Election Resources on the Internet:
Parliamentary Elections in Malta - Elections to the House of Representatives
by Manuel Álvarez-Rivera

The Republic of Malta held a general election on Saturday, March 9, 2013, following the collapse of Prime Minister Lawrence Gonzi's government on December 10, 2012. An overview of the proportional representation system used to choose members of the Mediterranean island nation's unicameral Parliament - the House of Representatives - is presented here.

May 22-25, 2014 European election results will be available here. The Government of Malta will also have detailed 2014 European election results for Malta here.
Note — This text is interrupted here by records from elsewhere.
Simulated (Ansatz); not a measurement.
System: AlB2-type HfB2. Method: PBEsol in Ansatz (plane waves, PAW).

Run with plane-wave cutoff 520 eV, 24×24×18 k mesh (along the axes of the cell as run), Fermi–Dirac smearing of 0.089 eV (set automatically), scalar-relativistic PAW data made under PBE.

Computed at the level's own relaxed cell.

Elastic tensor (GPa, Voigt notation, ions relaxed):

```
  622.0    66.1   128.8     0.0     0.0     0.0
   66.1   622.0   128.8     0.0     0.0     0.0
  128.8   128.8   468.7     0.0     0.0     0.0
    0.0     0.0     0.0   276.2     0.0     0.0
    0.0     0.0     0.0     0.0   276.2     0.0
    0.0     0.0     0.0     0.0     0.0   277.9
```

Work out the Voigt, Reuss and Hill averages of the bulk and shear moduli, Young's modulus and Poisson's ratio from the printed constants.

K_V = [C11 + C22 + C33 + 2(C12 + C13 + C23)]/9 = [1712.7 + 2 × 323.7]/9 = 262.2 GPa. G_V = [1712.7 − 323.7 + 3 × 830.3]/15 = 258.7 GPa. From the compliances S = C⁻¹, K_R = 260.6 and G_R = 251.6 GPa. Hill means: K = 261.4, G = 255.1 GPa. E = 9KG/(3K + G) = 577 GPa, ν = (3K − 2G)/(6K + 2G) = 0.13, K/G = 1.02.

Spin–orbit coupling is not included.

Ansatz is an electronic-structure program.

Nationwide and district-level results are available here for the following House elections:

      March 9, 2013      
      March 8, 2008      
      April 12, 2003      
      September 5, 1998      
      October 26, 1996      
      February 22, 1992      
      May 9, 1987      
      December 12, 1981      
      September 17-18, 1976      

Nationwide totals are also available for the following House elections:

      June 12-14, 1971      
      March 26-28, 1966      
      February 17-19, 1962      

The election statistics presented in this space come from reports and data files published by Prof. John C. Lane's Elections in Malta, the Department of Information of Malta and the Electoral Commission of Malta.


The Electoral System

The Parliament of Malta consists of the President and a single chamber, the House of Representatives.

The House of Representatives is composed of 65 members directly elected by universal adult suffrage for a five-year term of office. House elections are carried out in thirteen five-member constituencies by the Single Transferable Vote (STV) system, which combines proportional representation (PR) with preferential voting. Under this system, voters indicate a first preference for one candidate, and may rank the remaining candidates in successive order of preferences on the ballot paper.

In each constituency, House seats are awarded to candidates who attain the constituency quota, calculated by dividing the number of valid first preference votes cast in the constituency by one more than the number of seats to be filled, and then adding one to the result. A candidate whose first preference vote total equals or exceeds the quota is immediately elected; if the candidate obtained more first preference votes than the quota, the surplus is distributed among the remaining candidates, in proportion to the second preferences of all votes cast for the successful candidate. The surplus transfer may result in the election of one or more candidates, in whose case the described procedure is repeated. However, if there are unallocated seats after transferring surplus votes from elected candidates, the candidate with the lowest number of votes is eliminated, and the preferences of the eliminated candidate are transferred to the remaining candidates. These two processes are repeated until all seats are filled.

Under the terms of a 1987 constitutional amendment (revised in 1996), if a political party won an absolute majority of valid first preference votes but obtained fewer House seats than the remaining parties' combined total, or if only two parties secured parliamentary representation and the party with the largest number of votes did not obtain the largest number of seats, then the largest party's seat total was increased until it attained a one-seat majority. A further 2007 revision of the aforementioned amendment provides for the increase in the number of seats won by a party in the event its proportion of House mandates is smaller than its share of first preference votes, excluding votes cast for parties that fail to win any House seats. The additional seats are allocated according to the lowest ratio of first preference votes to House seats among qualifying parties, and assigned to the party's defeated candidates with the largest number of votes at the last count.

The Political Parties

While proportional representation electoral systems such as STV are usually conducive to multi-party politics, Malta stands out as an exception to the rule: since the country attained its independence from the United Kingdom in 1964, the existing multi-party system has evolved into a two-party system in which the right-of-center Nationalist Party (PN) and the moderately leftist Malta Labour Party (MLP) have alternated in power. In addition to PN and MLP, Malta has a third party, the environmentalist-oriented Alternattiva Demokratika - The Green Party (AD), which has contested every House of Representatives election since 1992. However, since 1966 only PN and MLP have been represented in Parliament.

PN held power from 1964 to 1971, when MLP won a one-seat majority in the House of Representatives. Labour was returned to power with a slightly larger three-seat majority in the 1976 and 1981 general elections, but in the latter the party polled fewer first preference votes than PN, and the outcome of the election triggered a major political crisis. The 1987 general election produced a result nearly identical to that of the preceding election - once again, PN obtained a narrow absolute majority of first preference votes, yet came up three seats behind MLP - but a constitutional amendment adopted prior to the event gave the Nationalists a one-seat majority in an expanded House of Representatives. Save for a brief interval between 1996 and 1998 in which Labour held office, PN remained in power until 2013, when MLP won a landslide victory.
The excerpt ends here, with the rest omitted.